She takes up the definition of anti-semitism to include anti-zionism. “Zionism is the national identity of the Jewish people,” she said.
But she doesn’t address at all the anxiety and revulsion many feel for Israeli expansionism, the kind of Zionism, currently represented in the Israeli government, which aspires to a greater Israel that includes the West Bank and Gaza.
She said: “In Ireland’s view of the war, there is almost no context at all.”
That is nonsense. The context of the war is an historic, unresolved friction between Israel and the Palestinians over sovereignty of disputed territory.
It is possible to hold in mind the two ideas that Israel has driven Palestinians to the wall and that Hamas has capitalised on that as a wedge into which it can drive its jihadism.
The Palestinian Authority has already accepted the state of Israel within its internationally recognised legitimate borders. Ireland recognising a Palestinian state is not a “reward for terrorism”.

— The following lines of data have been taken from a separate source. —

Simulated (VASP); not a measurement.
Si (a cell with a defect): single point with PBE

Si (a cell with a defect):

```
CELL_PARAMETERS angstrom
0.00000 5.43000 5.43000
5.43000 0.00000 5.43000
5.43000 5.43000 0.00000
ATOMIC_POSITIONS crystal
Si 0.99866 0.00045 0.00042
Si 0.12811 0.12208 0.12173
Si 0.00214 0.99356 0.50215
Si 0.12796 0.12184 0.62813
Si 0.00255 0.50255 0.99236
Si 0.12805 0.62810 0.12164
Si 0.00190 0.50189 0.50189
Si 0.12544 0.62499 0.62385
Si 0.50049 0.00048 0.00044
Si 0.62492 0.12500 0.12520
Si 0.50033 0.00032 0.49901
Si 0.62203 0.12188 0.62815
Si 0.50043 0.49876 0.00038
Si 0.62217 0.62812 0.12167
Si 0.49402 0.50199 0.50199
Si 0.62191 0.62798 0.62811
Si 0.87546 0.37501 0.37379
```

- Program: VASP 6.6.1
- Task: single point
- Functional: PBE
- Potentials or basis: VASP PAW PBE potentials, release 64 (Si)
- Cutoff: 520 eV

Ms Erlich has a job to do, making excuses for the rash vengefulness of her country.
The Irish government has a job to do too, to represent the deep conviction of many in this country that Palestine is a state being progressively eroded and which deserves to have more secure states speak up for it.
The war now threatens to escalate across the whole region. Israel must be protected. That will be a prime strategic interest. It doesn’t mean we have to endorse its criminal actions.